The island in many ways gives them a clean slate - a tabula rasa, as one of the first episodes puts it. It is a fresh start and a chance for them to make themselves over as new people, without their past haunting them.

The ability to say that they are sorry, to confess the wrongs of their lives and to make amends is difficult. Kate finds that she cannot apologize for killing her step-father, nor Eko for the destruction that followed as he tried to save his brother from a similiar fate. But Charlie does find ways to say that he is sorry and successfully gives up heroin use. Sawyer makes amends with the survivors by throwing a boar feast. Juliet tries to prove she is on the side of the survivors through telling the truth about being a "mole."

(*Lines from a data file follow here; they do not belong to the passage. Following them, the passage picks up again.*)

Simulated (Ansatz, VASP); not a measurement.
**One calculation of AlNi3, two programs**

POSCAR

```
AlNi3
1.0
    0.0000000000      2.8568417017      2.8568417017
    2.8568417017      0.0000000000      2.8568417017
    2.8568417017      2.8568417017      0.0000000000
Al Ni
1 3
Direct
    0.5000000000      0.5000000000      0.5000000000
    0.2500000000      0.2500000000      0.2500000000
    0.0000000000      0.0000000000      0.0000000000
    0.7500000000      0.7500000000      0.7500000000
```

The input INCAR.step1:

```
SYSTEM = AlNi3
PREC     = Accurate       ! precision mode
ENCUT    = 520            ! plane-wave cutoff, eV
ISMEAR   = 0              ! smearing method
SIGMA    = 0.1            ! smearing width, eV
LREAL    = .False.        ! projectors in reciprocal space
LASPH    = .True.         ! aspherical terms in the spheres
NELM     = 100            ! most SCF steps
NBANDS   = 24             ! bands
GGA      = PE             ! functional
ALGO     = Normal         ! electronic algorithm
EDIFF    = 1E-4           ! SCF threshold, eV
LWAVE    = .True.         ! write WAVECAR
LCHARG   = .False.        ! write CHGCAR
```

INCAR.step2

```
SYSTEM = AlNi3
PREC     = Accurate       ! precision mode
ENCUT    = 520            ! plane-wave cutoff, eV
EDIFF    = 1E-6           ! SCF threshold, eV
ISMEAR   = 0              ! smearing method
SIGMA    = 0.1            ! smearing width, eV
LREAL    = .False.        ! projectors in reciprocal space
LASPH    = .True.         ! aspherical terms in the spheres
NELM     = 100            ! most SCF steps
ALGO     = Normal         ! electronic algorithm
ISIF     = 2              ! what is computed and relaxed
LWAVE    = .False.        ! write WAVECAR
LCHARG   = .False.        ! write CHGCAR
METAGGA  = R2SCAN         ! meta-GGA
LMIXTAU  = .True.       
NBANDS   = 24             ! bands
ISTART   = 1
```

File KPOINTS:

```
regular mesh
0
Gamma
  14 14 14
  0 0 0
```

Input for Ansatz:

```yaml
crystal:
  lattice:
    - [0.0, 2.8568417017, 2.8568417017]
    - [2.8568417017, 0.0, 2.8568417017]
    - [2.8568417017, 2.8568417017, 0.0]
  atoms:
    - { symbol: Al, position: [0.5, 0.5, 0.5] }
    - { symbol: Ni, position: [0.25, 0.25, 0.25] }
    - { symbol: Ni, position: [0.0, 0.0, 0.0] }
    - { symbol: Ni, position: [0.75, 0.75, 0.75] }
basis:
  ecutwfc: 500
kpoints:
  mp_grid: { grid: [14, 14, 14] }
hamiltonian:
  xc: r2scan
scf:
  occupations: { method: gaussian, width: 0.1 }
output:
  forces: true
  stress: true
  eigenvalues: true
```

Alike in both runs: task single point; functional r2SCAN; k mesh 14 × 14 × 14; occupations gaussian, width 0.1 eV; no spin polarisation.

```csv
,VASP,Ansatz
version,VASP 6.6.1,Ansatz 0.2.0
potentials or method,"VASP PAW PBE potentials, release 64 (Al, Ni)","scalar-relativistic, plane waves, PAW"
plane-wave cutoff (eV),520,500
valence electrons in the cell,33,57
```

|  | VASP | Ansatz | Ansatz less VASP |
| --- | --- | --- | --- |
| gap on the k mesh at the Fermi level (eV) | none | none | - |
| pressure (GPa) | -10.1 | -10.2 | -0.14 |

And yet, as fear and anger take over, darkness again creeps in. On the first night in their camp, Eko takes the lives of two men that have tried to haul him off. Sayid returns to torture as a means of getting information. Sawyer just cannot leave the con alone when he feels that power has slipped away from him.

In the game of backgammon, light and darkness cannot exist on the same point at the same time. Either there are too many counters of the one color and the other cannot move in, or there is a one on one confrontation. As the light or dark counter moves onto a point occupied by another - the "blot" - the blot must leave the board and is placed on the bar between the sides of the board. That counter must now start from the beginning and make its way all the way back around the board.

That constant interplay, the struggle between light and dark is present in our lives. Faced with temptation, encountered with fear, we must make a choice to move and to confront those opposing forces or to sit back and wait for the darkness to win. As we see all too clearly in Lost, mistrust and secrecy become avenues for darkness to work. Yet, we know through scriptures that through prayer, through community, through open hearts, we are strengthened by others and by God to face those opposing forces. Jack's famous, "live together, die alone," is not only a statement about survival - but a recipe for how they can strengthen themselves for the battle of hearts and minds. If only they could figure out a way to follow it.